Madelyn sits on a section of the blue line away from other students. I wonder to myself whether she has particular friends by whom she likes to sit. At the end of Mr. Tarnowski's story, music begins, and without a word of instruction, the children stand and begin to sing along and act out the motions of the song. A new song follows, and with one short stanza of introduction, the students begin to sing. Very enthusiastically, I notice, and even Madelyn is singing the words, and following the blue line around in a circle as they mimic riding a pony that is walking, trotting, and then galloping.  Even though the twenty-plus students here today are between 2.5 and 6 years old, and they each choose a different pace for their "pony's" gait, there is no pushing or impatience in the circle.

When the music stops, every child sits down quietly. Still the teacher has issued no commands, but quietly watches or sings and gallops along.  He joins them on the blue line and booms a friendly "Good morning!" to which he receives a boisterous echo from the class. After a reminder about how to breathe as if the lungs are divided into three parts, the children take several long, deep breaths along Mr. Tarnowski--filling the upper, middle, then lower lungs and exhaling in the same fashion. One little girl rises to squirt some hand sanitizer, then returns to her seat. A very young student is kindly guided back to his space by Mrs. Tarnowski. The atmosphere is serene and peaceful. These students behave maturely as a result understanding and respect, not fear.

Yesterday's unfinished work is handed out to a few students. Mr. Tarnowski advises a couple of older girls (probably age 5) to go select an age-appropriate job in either language or math.  He then calls names one by one to join Mrs. Parker in Practical Life for a new lesson. I notice the students filing out are some of the youngest.  He asks Madelyn to bring him the farm animals job, and the remaining students gather around him for a lesson which involves reading the names of the animals. First they same the name of the toy plastic animal as he sets each one on the carpet. Next he shows them a small card with an animal's name written on the front, and they work together to sound out the letters and read the word. Everyone participates, and Mr. Tarnowski corrects by using phrases such as "It's important to look at the first letter in a word. What does "pig" begin with?" And when the children respond with "puh," they look again at the word he is holding and say, "dog!"  He also reviews new sounds like "sh" and "ee" in sheep.

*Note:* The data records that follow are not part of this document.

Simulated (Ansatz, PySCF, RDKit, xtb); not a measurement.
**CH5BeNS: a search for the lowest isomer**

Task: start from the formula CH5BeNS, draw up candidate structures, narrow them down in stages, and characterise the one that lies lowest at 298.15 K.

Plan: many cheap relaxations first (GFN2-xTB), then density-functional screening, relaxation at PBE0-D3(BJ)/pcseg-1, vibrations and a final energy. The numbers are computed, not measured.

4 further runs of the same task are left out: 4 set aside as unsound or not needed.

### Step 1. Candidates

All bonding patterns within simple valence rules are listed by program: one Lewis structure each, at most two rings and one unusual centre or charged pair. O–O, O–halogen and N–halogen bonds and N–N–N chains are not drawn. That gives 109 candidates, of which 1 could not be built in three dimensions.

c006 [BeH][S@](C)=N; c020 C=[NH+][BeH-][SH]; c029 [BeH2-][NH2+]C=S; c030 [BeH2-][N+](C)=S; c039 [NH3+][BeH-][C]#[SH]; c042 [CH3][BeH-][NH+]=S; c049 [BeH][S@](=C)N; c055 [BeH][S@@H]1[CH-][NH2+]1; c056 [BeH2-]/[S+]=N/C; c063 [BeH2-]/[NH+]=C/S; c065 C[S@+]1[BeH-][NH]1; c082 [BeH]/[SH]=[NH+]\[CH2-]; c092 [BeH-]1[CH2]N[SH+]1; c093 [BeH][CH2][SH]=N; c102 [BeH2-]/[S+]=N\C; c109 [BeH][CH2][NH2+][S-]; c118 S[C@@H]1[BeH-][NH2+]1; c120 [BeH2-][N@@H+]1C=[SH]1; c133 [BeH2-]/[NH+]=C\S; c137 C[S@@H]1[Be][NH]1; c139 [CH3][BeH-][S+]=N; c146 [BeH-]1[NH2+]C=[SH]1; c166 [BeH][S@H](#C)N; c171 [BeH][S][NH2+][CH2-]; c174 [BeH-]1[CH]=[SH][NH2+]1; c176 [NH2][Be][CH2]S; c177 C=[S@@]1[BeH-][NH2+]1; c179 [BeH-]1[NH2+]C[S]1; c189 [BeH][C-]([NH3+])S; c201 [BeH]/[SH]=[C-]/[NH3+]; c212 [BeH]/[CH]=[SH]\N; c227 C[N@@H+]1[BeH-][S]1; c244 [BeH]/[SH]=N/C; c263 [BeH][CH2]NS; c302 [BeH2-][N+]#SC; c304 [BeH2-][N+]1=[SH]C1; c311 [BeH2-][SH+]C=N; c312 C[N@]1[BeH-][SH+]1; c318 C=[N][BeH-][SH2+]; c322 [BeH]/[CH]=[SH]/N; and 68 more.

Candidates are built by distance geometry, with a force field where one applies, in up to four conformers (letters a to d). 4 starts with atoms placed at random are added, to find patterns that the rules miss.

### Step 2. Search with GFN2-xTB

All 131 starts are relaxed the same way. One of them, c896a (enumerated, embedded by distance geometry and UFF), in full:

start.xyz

When she is excused to return the farm animal basket to its shelf and find her own work, Madelyn heads straight for the painting easel. She clips a paper to it, puts on her apron, then asks Mrs. Parker to write her name on the paper. "Madelyn" is written in small dashed letters, which Madelyn traces herself with a pencil before creating a bright orange masterpiece. While she paints, I notice Madelyn's cousin Jack working on a job with dried beans and two wooden bowls. Another child is using an eye dropper and blue liquid in a cup. Two students are enjoying a snack: juice they poured and crackers they counted out themselves.  Mrs. Parker returns to help Madelyn hang her painting to dry, then Madelyn washes the easel with a sponge, folds the apron and returns it to a shelf before finding her next job.

I follow Madelyn back into the other room. An older student has asked Mr. Tarnowski to check her work, and Madelyn watches him play a little game asking her to read the words on some cards. As she sees the letters and hears the words, I know reading skills are developing. When that game is finished, Madelyn chooses a job from the shelf and asks her teacher for a lesson. She unrolls a small rug on the floor to designate her work space and they sit together. Another boy has finished his previous task and joins them because he is interested. Mr. Tarnowski and Madelyn begin to lay out the series of small paper clocks for a lesson about time.

There is laughter and chatting, these are normal children. But the environment is orderly and peaceful. Two students work together on a puzzle.  An older child compliments a younger one on his letter-tracing. Mrs. Tarnowski notices that the paper with pre-printed dashed letters is upside down, so she gently turns it and suggests in a friendly tone, "sometimes it works better this direction." The culture cultivates respect. When one student inadvertently walked across another's rug (her designated workspace), Mr. Tarnowski reminded her, "I don't believe it's polite to walk on someone else's rug, but I do believe it's polite to walk around it," and the child returned and walked around the appropriate way.

As much as I value the time I have to work uninterrupted while Madelyn is at school, the few times that I have scheduled an observation I have felt a desire to just stay and watch the rest of the morning. I find the interactions between children and with teachers very intriguing, and it is a rare pleasure to watch Madelyn conduct herself freely in a realm that belongs to her, not to me.
Madelyn and Mike Tarnowski ~ Spring 2010

1 comment:

Jaeyde said...

Montessori's ideas about schooling are really interesting. Too bad very few schools use her methods past 2nd grade.